I’m trying to setup diarization system with speaker embedder for further clustering.
I’ve decided to use GE2E-XS loss, extension of GE2E loss, used in turn-to-diarize, which is mostly my inspiration. For this loss calculation I’d need batches of data in shape [n speakers x m utterances]. I think such random choice for batching is simple task when we operate on list of the files and I’ve found PyTorch implementation of such dataset and dataloader.
My problem is with the usage of tf.data.Dataset
, which I build from TFRecords, because otherwise my training is input-bounded by network HDD drive with indexing issues (slow on many small files). I’d like to get different pairs with different utterances in each epoch.
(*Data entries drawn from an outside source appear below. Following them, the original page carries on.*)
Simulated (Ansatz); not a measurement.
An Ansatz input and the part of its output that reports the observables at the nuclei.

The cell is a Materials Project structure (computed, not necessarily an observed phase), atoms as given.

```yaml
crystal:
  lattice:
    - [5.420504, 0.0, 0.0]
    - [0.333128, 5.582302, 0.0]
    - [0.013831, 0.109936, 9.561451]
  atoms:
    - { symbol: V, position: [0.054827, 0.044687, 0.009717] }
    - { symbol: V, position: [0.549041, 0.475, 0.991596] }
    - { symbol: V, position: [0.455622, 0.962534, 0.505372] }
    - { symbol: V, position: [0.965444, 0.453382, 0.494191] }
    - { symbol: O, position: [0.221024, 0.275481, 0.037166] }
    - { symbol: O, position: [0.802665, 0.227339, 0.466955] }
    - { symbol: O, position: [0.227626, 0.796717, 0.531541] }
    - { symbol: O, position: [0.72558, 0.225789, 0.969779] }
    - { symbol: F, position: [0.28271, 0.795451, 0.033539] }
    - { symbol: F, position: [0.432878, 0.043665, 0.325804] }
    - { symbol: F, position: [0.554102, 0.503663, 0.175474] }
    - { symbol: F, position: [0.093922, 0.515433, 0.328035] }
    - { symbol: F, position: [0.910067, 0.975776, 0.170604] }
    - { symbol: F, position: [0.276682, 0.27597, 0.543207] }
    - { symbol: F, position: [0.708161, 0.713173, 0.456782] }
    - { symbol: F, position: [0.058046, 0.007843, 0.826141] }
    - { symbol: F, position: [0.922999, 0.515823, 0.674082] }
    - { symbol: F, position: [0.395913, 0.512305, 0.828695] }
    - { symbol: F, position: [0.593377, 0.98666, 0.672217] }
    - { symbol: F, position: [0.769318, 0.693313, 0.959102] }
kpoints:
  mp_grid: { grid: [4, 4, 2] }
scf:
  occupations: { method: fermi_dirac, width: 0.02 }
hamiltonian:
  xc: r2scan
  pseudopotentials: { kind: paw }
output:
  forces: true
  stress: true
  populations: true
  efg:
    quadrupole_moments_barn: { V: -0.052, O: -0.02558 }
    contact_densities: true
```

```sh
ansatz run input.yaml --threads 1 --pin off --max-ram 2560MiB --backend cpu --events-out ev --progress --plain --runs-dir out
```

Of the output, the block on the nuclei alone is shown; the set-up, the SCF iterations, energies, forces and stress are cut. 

Each of my tf.train.Example
has such structure: {spectrogram, speaker_id, misc…}. Notice that each speaker has different amount of samples.
My idea was to:
- Load dataset from TFRecords and parse it;
- Shuffle it each epoch (to get different order of utterances every epoch);
- Filter the dataset in such way that produces dataset for each of the speakers Dataset = {dataset_speaker_0, dataset_speaker_1, …, dataset_speaker_k}. List of speakers is know and is loaded from CSV with sources that I use to build TFRecords;
- Shuffle the list of these speaker datasets (so I get different order and combinations of speakers in each epoch);
- Batch by somehow selected n speakers and iter through their dataset with m utterances as long as there is enough data left (Any unused data would come from speakers with less than m utterances left or the case where there is no n speakers left to select).
I’m not the expert in tf.data
datasets by any means and previously I worked mostly with cases where each sample was independent. I’m a bit worried about complexity of such operations (how fast filtering the dataset into individual datsets for each speaker can go? Maybe I should directly prepare tfrecords for each speaker?). I have also no idea how to solve the step #5. I’ve seen choose_from_datasets
method, but I’m still not sure how to use it in this scenario.
I’d appreciate your feedback on those two topics (memory+time complexity of filtering one big dataset + batching).